Mrs Fundira and her family own 1 and half acres of land at the back of her yard but the land was underutilised due to poverty within the family.  After joining the Self Help Group and received training on opportunity identification that’s when she realised a great opportunity within the community and borrowed money from the group savings and start a business. She ventured into farming as a business which specialises in tomatoes production. Ruth and her family started by planting 200 plants of tomatoes at the back of their yard and they were using bucket system to water the garden.

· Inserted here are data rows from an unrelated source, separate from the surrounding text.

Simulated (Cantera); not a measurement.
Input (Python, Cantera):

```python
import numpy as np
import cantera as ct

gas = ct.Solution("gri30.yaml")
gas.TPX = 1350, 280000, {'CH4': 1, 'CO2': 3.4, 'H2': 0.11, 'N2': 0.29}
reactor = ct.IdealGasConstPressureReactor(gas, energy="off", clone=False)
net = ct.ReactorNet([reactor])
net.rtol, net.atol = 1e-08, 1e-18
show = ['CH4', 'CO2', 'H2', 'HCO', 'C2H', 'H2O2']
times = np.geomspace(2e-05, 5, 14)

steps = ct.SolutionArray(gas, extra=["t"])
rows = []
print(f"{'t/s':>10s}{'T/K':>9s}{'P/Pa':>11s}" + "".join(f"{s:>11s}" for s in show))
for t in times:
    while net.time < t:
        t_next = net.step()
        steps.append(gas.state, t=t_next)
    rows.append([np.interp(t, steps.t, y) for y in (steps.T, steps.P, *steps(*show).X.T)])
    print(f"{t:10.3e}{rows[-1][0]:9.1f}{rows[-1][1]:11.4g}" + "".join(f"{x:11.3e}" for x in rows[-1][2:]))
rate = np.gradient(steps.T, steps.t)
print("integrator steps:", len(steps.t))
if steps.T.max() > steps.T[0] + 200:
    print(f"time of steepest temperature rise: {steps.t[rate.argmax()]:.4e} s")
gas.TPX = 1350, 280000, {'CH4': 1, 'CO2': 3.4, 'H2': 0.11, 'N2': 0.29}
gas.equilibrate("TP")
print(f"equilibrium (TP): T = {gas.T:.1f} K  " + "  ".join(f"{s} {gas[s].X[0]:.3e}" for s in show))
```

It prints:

From the proceeds of the business they managed to buy a submissive pump which helped them to increase their production to 1200 plants. She testified that coming of Hand in Hand trainings helped her a lot “Ndaiva chiseko chenyika ndichishaya chekudya asi iko zvino ndakukwanisa kutenga chikafu uye kubhadharira vazukuru kuenda kuchikoro zvandakatadza pavana vangu”.  She further alludes that trainings helped her to further take farming as a business as she is now able to calculate the profits and losses incurred in her business. As she narrates her story she mentioned that they were only 2 round huts at their homestead up to 2015, but now they own a three roomed house roofed with metal sheets. Ruth “I never thought of owning and sleeping in beautiful house, cause of the life we used to leave. Now we own three cattle, one in my name and all the members of Takabata own a cattle.”  Titos Fundira, Ruth’s husband had quoted saying “ I worked for 12 goods years but I failed to build a good house but with the help of this golden woman it only take less than to 2 years to own a beautiful house, shuwa musha mukadzi


Ruth and her husband had great future plans as they anticipates to have a 1000 litre tank in their garden so that they do away with the bucket system which is labourers. She also appreciate the value addition training which she hope to use in future to maximise her profit from the business. The family believes that with the continued support and trainings from Hand in Hand Zimbabwe and government ministries they are going to achieve a lot in the next few coming years. The also mentioned that if some of their community member embrace the ideas of Hand in Hand their community can become more better as witnessed in what they have achieved in these few years they have been working with the organisation. They went on to give praise to the organisation and encouraged members their came across to keep up the good work and better people’s lives.

Complied by

George T Baya

KNOWLEDGE the liberator

Constantine Mhlanga is 59 years old, a widower and a father of 4 children. 2 of them are married while the other 2 are still under his guardianship. Mr Mhalnga leaves in ward 10 Chachacha which is 25 km south-east of the scenic Shurugwi. He was retrenched from Shangani mine and received his package during the hyper-inflation era. This did not work out well for him and he drowned back into a poor life. However if you visit Constantine house for the first time you will not believe if it is a house of a normal village man. In attending the ward meetings, that’s when he met a Hand in Hand EDF and the field officer who were giving an update as well as selling the programme to the community. He got interested and visited the EDF at her house to find more about the programme and how he will benefit from the trainings. They went and mobilised other village members and formed their group known as Budiriro self-help group which consist of 10 members, 3 males and 7 females. Before joining Hand in Hand Zimbabwe Constantine was practising farming as a norm as everyone in the village do. His yard is more than an acre and blessed with a big pool of water but all this was underutilised. pastedGraphic.png

Prior to Hand in Hand Constantine had only 16 beds in the garden as this was only for subsistence. “I had lost hope in life after losing all my retrenchment package during the hyper-inflation era. I never thought of self-reliance again and was now relying everything on my children. After joining Hand in Hand the trainer taught me on opportunity identification, record keeping and marketing. I am now a well-known man in the village and rich in knowledge.”

Farming as business



After joining Hand in Hand thats when he realised he can make a living out of the resource that were at his disposal which is a big pool of water and fertile soil and that’s when he enlarged his garden and planted 50 beds. He is now earning a living out of the horticulture, he is now supplying more than 100 bundles of green vegetables per week at the local restarants each cost $0.50. “ When I look back to almost  a year ago I could not even earn $5 per week and I was relying on my children for everything, but now am able”  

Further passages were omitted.